Wednesday, January 15, 2003  
The writer as literary critic
Sometimes a work of fiction has a layer of literary criticism. This is true in at least two things I've written, the hyperdrama I call The Seagull Hyperdrama, my expansion of Chekhov's play into hyperdrama, and a short story, Teddy at the Pool, which tells J.D. Salinger's story "Teddy" from a different point of view in order to disagree with the common interpretation of Salinger's story.

It's been years (decades!) since I've formally studied the scholarship of Salinger's work (what a former professor of mine called "the scholiast") but in the 1960s the common reading of the ending of "Teddy" was that the boy genius gets pushed by his sister into an empty swimming pool, killing him, which is an act he predicts. Some interpretations say he leaps to his death. I never believed either was the ending. For starters, I never believed the swimming pool was empty. We know from the story that it's not the regular pool cleaning day, when they empty the pool, but Teddy imagines they changed the day to today in order to make a point -- in other words, he makes a hypothesis. But it's just his hypothesis! There is absolutely no reason to believe him, that they actually changed the cleaning schedule. So I've always assumed there is, in fact, water in the pool because it is not the cleaning day -- and if there is water in the pool, then Teddy can't fall to his death (unless he drowns, which is not described). If this is so, then what happens at the end of the story?

What really happens in Salinger's story, in my view, is the drama I depict in my story, Teddy at the Pool. In this sense, the short story works as literary criticism while still meaning to be an engrossing story in its own right.

The Seagull Hyperdrama works its literary criticism of Chekhov's play in a different way. Here the task is not to disagree with the common critical reading of the material but rather to ask this question: what are all the characters doing when they are not on stage in Chekhov's play? The Seagull as hyperdrama, in other words, expands the stage to include the entire estate, not just rooms in it (different rooms for each act). What all the characters are up to becomes the focus of the play; here, as in all hyperdrama, everyone is "on stage" at all times (because the entire estate is "the stage") and each character becomes the main character -- that is, each character has a fully developed story that is just as important as any other.

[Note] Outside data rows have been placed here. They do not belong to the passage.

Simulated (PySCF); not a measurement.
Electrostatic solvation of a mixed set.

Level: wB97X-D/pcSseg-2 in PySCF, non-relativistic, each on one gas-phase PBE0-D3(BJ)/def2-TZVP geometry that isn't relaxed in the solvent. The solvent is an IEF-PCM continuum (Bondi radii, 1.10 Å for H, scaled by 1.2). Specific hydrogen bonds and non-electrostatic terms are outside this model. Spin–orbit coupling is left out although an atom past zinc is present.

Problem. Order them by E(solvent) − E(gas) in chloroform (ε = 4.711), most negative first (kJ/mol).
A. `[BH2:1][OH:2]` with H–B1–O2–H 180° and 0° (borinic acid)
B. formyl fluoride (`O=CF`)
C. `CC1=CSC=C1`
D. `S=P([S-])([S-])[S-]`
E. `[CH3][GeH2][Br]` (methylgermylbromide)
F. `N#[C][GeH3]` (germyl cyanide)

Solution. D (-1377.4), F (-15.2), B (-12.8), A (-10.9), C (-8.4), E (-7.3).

Here the layer of literary criticism becomes the interpretation the writer must do in order to be able to write all these extra scenes. In the hyperdrama, only about 20% of the writing is Chekhov's, the rest mine, because most of the actual action happens off the Chekhov stage.

In his book Love's Body, Norman O. Brown wrote that "the proper response to poetry is not criticism but poetry." Sometimes writers do this explicitly, responding to works of art by creating other works of art. This is what I hoped to do in the two works above.